By John Russonello
November 2006

The recent Congressional approval of President Bush's anti-terrorism legislation is the latest example of the power of fear. In this case, it was not the fear of Islamic fundamentalists that motivated many Democratic Senators and Representatives to vote to give President Bush extraordinary powers. Instead, it was the fear of Republican campaign operatives who paralyze Democratic lawmakers with the words, “the Senator is weak on terrorism.”

The advice that Washington wise men give to Democratic incumbents is even if you think it is wrong, vote for the President's anti-terrorism bill or else the Republicans will do to you what they did to Max Cleland. Decorated Vietnam War hero Max Cleland lost his seat in the U.S. Senate election in 2002 when a Georgia lawyer named Saxbe Chamblis ran ads saying Cleland was soft on fighting terrorism.

Although it was four years ago, the shadow of Chamblis' ads still loomed large over the 12 Democratic Senators and 32 House Democrats, including two running for Senate, who most recently voted to give the President the authority to imprison people indefinitely and torture them based only on his suspicions rather than on evidence. The legislation violates the Constitution and the basis of our laws going back to the Magna Carta.
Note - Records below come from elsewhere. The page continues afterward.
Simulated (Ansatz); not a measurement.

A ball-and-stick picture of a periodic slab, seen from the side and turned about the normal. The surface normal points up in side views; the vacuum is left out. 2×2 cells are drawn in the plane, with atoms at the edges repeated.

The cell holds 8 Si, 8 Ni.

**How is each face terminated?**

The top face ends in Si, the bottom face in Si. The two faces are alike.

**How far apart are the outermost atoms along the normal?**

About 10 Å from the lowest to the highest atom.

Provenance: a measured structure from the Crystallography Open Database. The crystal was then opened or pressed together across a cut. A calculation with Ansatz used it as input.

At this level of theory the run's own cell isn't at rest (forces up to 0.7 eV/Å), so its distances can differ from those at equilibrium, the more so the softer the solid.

If members of the opposition party refuse to object when the President disobeys the Constitution and repudiates America's long held values, how can they call themselves the opposition?

Their fear of the President and his ad men is misplaced. In our survey and focus group work across the country in recent months, we have heard Americans of every political stripe — reds and blues and shades of both — respond strongly to a message that the President should obey the law, and that torture, indefinite detention, and withholding evidence from detainees are not part of the America they believe in. This is not who we are, they tell us, and if we give up our values, the terrorists win.

We hear the same sentiments in four statewide polls that Belden Russonello Strategists (BRS) conducted last month for the ACLU in Pennsylvania, Connecticut, New Mexico, and Ohio. Large majorities of voters in each state would prefer Congressional candidates who oppose the President's policies on torture, extraordinary rendition, holding detainees at Guantanamo, and military tribunals. For example, 73% of voters in both Pennsylvania and New Mexico prefer a Congressional candidate who opposes “allowing government agents to capture people in foreign countries and secretly fly them to other countries, and then torture them to gather information about terrorism.” Candidates who would oppose such practices by our government would be preferred by 71% of Ohio voters and 72% of Connecticut voters, according to the BRS surveys.

One wonders why Democrats continue to be afraid of a President who holds a 42% approval rating and who 58% of Americans believe “intentionally misled” the country on why we went to war in Iraq (Gallup, September '06).

When Democratic candidates fail to articulate the public's anxieties with the Bush Administration's policies, voters are left to wonder: Why is my view not being voiced? Some even begin to think: Maybe the President is right?

For every Max Cleland, there are several other examples of Democratic candidates who have opposed the President and succeeded. All seven Senate candidates running for reelection in 2004 and who openly opposed the war in Iraq won their races — at a time when the Washington wise men counseled Democrats to go along with the war.

Unfortunately, this lesson has gone unlearned by most of Washington. When the Democratic party's positions on issue after issue — the war in Iraq, terrorism, taxes, education — are based primarily on fear of the opponent, it is the fault of the incumbency class in Washington. These are the politicians and consultants who share an interest in avoiding distinctions on issues in order to get reelected and re-hired with the least amount of effort.

Unless Democrats overcome their fears, and start leading instead of following three steps behind, they may win reelection but they will continue to lose the confidence of the American people in their ability to govern.

John Russonello is a partner in the public opinion research and strategic communications firm Belden Russonello Strategists in Washington.